The Weirdest Facts We Could Find About the True History of Halloween

The Weirdest Facts We Could Find About the True History of Halloween

Natasha sheldon - October 31, 2017

The Weirdest Facts We Could Find About the True History of Halloween
A depiction of villagers driving away the Darkness. Google images

3. Bonfires and Lanterns

Bribery was not the only way to ensure safety from the spirits. Fire also played its part: to purify and protect. As soon as night fell on Samhain Eve, the clan would light the flames. This fire took a slightly different form depending on local customs. In some areas, brushwood torches were formed and used as to light a vast communal bonfire. Elsewhere, each family had their own, smaller affair. What was common was, the fires were a central rallying point for the family or clan, a place to gather in safety – and to use to drive away harm.

In parts of Scotland, once the clan lit the fire, a great shout would go up. Then, a youth would light a torch from it and run about the fields, to ward off the darkness- and by default whatever hid within it. In England, from the seventeenth century, the practice of Halloween bonfires began to die out, as religious reformers frowned upon old traditions and the blazes shifted to November 5, Guy Fawkes night. But the practice of purifying with a fire remained.

In Lancashire, it took various forms. The tradition known as ‘Laying the Witch’ became common in the hills around Pendle. Participants would walk the hills at around midnight, each holding a lighted candle to ward off witches. Elsewhere in the same county, farmers circled their fields, holding a wad of burning straw on the end of a pitchfork, to protect winter crops from any malicious elements. The smoke from the bonfires was also used for purification of people as they bathed in the smoke.

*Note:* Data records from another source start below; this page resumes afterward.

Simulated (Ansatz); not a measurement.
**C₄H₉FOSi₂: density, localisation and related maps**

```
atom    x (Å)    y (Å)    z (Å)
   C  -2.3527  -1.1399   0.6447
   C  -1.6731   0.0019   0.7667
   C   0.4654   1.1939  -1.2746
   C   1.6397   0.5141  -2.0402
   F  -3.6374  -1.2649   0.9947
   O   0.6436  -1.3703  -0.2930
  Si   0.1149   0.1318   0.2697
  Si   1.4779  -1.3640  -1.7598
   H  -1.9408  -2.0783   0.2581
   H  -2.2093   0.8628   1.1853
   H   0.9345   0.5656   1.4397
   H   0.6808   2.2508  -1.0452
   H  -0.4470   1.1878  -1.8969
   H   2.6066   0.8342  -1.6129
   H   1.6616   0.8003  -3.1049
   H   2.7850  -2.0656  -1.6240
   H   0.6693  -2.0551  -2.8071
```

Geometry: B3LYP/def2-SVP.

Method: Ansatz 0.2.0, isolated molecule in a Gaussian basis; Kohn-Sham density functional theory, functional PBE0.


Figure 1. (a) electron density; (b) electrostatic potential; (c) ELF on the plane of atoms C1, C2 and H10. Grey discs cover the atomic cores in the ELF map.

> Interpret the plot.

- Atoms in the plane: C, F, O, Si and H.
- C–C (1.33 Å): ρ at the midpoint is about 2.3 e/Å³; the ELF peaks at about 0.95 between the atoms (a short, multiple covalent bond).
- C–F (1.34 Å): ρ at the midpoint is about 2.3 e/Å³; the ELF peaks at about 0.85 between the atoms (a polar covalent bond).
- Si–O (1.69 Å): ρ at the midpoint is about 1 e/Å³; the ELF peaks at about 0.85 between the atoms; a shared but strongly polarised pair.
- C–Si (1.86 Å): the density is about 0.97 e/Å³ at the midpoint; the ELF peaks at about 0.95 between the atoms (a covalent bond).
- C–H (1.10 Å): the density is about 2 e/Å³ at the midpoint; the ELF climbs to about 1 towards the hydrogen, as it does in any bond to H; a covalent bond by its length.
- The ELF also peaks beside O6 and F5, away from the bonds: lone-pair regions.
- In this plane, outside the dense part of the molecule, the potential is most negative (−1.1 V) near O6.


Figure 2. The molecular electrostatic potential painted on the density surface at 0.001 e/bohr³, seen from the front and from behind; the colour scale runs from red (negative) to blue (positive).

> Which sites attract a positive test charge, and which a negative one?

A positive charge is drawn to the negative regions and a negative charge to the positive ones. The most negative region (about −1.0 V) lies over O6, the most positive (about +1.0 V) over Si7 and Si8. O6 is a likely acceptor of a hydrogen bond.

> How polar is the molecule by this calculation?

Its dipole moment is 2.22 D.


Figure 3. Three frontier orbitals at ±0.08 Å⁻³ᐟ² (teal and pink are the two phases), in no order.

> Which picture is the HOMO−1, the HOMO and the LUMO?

Fire has survived as part of the Halloween celebrations- right up until the present day in another form: the lantern. The Jack O’ Lantern as it was commonly known in the east of England became popular in the seventeenth century. Originally made from turnips or mangle worzels (and later, in America, from pumpkins) these vegetable lanterns were carved with goblin faces to represent the spirits abroad on Winter’s Eve. Such lamps lit people’s way through the darkness of the night- and were used to scare away any danger.